I’m Screwtape, also known as Skyler. I’m an aspiring rationalist originally introduced to the community through HPMoR, and I stayed around because the writers here kept improving how I thought. I’m fond of the Rationality As A Martial Art metaphor, new mental tools to make my life better, and meeting people who are strange in ways I find familiar and comfortable. If you’re ever in the Boston area, feel free to say hi.
Starting early in 2023, I’m the ACX Meetups Czar. You might also know me from the New York City Rationalist Megameetup, editing the Animorphs: The Reckoning podfic, or being that guy at meetups with a bright bandanna who gets really excited when people bring up indie tabletop roleplaying games.

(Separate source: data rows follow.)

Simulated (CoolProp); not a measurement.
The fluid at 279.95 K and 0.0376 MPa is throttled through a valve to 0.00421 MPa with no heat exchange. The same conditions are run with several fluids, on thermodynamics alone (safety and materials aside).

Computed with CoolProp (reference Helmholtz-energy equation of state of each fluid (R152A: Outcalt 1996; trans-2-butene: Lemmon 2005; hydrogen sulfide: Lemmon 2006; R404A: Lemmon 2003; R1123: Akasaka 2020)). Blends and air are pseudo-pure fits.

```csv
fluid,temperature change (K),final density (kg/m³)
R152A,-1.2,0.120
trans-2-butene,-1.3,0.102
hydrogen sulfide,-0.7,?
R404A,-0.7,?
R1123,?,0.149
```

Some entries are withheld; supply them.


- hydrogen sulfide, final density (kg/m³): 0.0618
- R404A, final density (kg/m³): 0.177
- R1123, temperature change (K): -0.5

I recognize that last description might fit more than one person.
I have a lot of interest in the data collection puzzle.
Object Level Questions
My last best writeup of the problem is the Unofficial 2024 LessWrong Community Census, in one of the fishing expeditions. My strategy has been to ask about things that might make people more rational (e.g. going to CFAR workshops, reading The Sequences, etc) and ask questions to test people’s rationality (e.g. conjunction fallacy, units of exchange, etc) and then check if there’s any patterns.
There’s always the good ol’ self-report on comfort with techniques, but I’ve been trying to collect questions that are objective evaluations. A partial collection of my best:
Calibration questions (“What are your odds that the population of Japan is >100 million?”)
Conjunction fallacy questions (Ask group A “What are your odds Russia and Ukraine are still at war in 2026?” and ask group B “What are your odds Putin is dead and Russia and Ukraine are still at war in 2026?”)
Units of Exchange questions (See the “Values and Dutch Booking” section of the census for one way I test that.)
Argument by authority (“Do you agree with Scott Alexander that Ritalin has less risk of Parkinson’s than Adderall?” where this is a mistake he’s since admitted.)
Brainstorm count (“How many unaccustomed uses of objects in this room for combat can you come up with?”)
Still, self-reports aren’t worthless.
Meta, how do we find good questions?
I’m tempted to ask people their goals, ask who’s succeeding at their goals or at common goals, and then operate as though that’s a useful proxy. There’s a fair number of people who say they want a well paying job and a happy relationship, and other people who have those things. Selection effects are sneaky though, and I don’t trust my ability to sort out people who are doing well financially because of CFAR’s good teachings from the people who were able to attend CFAR because they were already doing well financially.
On a meta level, I feel pretty excited about different groups that are trying to increase rationality asking each other’s questions. That is, if ESPR had a question, CFAR had another question, and the Guild of the Rose had a third question, I think it’d be great if each of them asked their attendees all three questions. Even better in my view to add a few organizations that are adjacent but not really aiming at that goal; ACX Everywhere or Manifold, for instance. Those would be control groups. The different organizations are doing different things, and if ESPR starts doing better on the evaluation questions than Guild of the Rose then maybe the Guild starts borrowing more from ESPR’s approach. If ACX Everywhere attendees have better calibration than Metaculus, then we notice we’re confused. I’ve been doing this for the ULWC Census already, and I’d be interested in adding it to after-event surveys.
Is there one or two questions CFAR wants to ask, or has historically asked, that you’d like to add to that collection? Put another way, what are the couple of evaluation questions you think CFAR alumni will do better on relative to say, ACX Everywhere attendees?